Free Cash Flow Calculator
Calculate Free Cash Flow (FCF) from operating cash flow minus capital expenditures.
Find FCF per share, FCF yield, and understand why Warren Buffett calls it 'owner earnings'.
Free Cash Flow Formula
Free Cash Flow (FCF) is the cash a business generates after paying for the capital investments needed to maintain and grow the business. It is the money truly “free” to be returned to investors.
Method 1 — Direct (most common):
FCF = Operating Cash Flow − Capital Expenditures (CapEx)
Method 2 — From Net Income:
FCF = Net Income + Depreciation & Amortization − Changes in Working Capital − CapEx
Both methods produce the same result when the numbers are consistent.
Why FCF Matters More Than Earnings
Warren Buffett famously calls FCF “owner earnings” — the cash that actually belongs to shareholders. Reported earnings (EPS) can be manipulated through accounting choices: changing depreciation methods, capitalizing expenses, adjusting reserves. Cash is harder to fake.
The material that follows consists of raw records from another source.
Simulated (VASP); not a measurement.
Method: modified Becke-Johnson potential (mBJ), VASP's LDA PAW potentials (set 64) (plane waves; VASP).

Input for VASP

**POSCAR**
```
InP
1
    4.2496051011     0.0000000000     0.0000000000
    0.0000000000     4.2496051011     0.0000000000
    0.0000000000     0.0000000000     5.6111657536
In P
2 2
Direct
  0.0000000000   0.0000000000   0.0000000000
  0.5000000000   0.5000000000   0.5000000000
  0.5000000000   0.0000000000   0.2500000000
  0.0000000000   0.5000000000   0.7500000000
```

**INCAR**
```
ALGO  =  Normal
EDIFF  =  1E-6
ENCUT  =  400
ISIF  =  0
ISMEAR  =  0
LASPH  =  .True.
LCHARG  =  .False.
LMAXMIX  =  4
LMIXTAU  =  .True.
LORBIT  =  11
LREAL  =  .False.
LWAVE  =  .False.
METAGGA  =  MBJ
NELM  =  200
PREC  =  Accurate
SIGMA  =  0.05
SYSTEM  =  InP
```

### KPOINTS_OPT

A company with high reported earnings but negative FCF is a red flag — it may be earning paper profits while burning through cash. A company with modest earnings but strong FCF is often undervalued.
FCF Per Share
FCF Per Share = FCF ÷ Shares Outstanding
This is directly comparable to Earnings Per Share (EPS) but much harder to manipulate.
FCF Yield
FCF Yield = FCF ÷ Market Capitalization × 100
FCF Yield tells you how much free cash flow you receive for every dollar invested in the company’s stock.
FCF Yield Interpretation
| FCF Yield | Interpretation |
|---|---|
| < 2% | Expensive — little return for the price paid |
| 2–4% | Fairly valued in most market conditions |
| 5–8% | Potentially undervalued — attractive entry |
| > 8% | Very cheap — or the market sees a risk you don’t |
| Negative | Company spending more than it generates — burning cash |
FCF vs Earnings Comparison
| Metric | Based On | Manipulation Risk |
|---|---|---|
| Net Income (EPS) | Accrual accounting | High |
| EBITDA | Earnings + add-backs | Medium |
| Operating Cash Flow | Actual cash | Low |
| Free Cash Flow | Cash minus investment | Very Low |
Worked Example
A technology company reports:
- Operating Cash Flow: $450 million
- Capital Expenditures: $85 million
- Shares Outstanding: 200 million
- Market Cap: $8 billion
- FCF = $450M − $85M = $365 million
- FCF Per Share = $365M ÷ 200M = $1.83/share
- FCF Yield = $365M ÷ $8,000M × 100 = 4.56% (fairly valued)
Pro Tips
- Compare FCF growth year-over-year — accelerating FCF is a strong bullish signal.
- Companies in heavy growth phases (Amazon in early years) often have low or negative FCF intentionally while investing for future returns.
- FCF margin = FCF ÷ Revenue. Best-in-class software companies achieve 25–40% FCF margins.
- Always verify CapEx is “maintenance CapEx” plus “growth CapEx” — management sometimes underspends on maintenance to inflate FCF temporarily.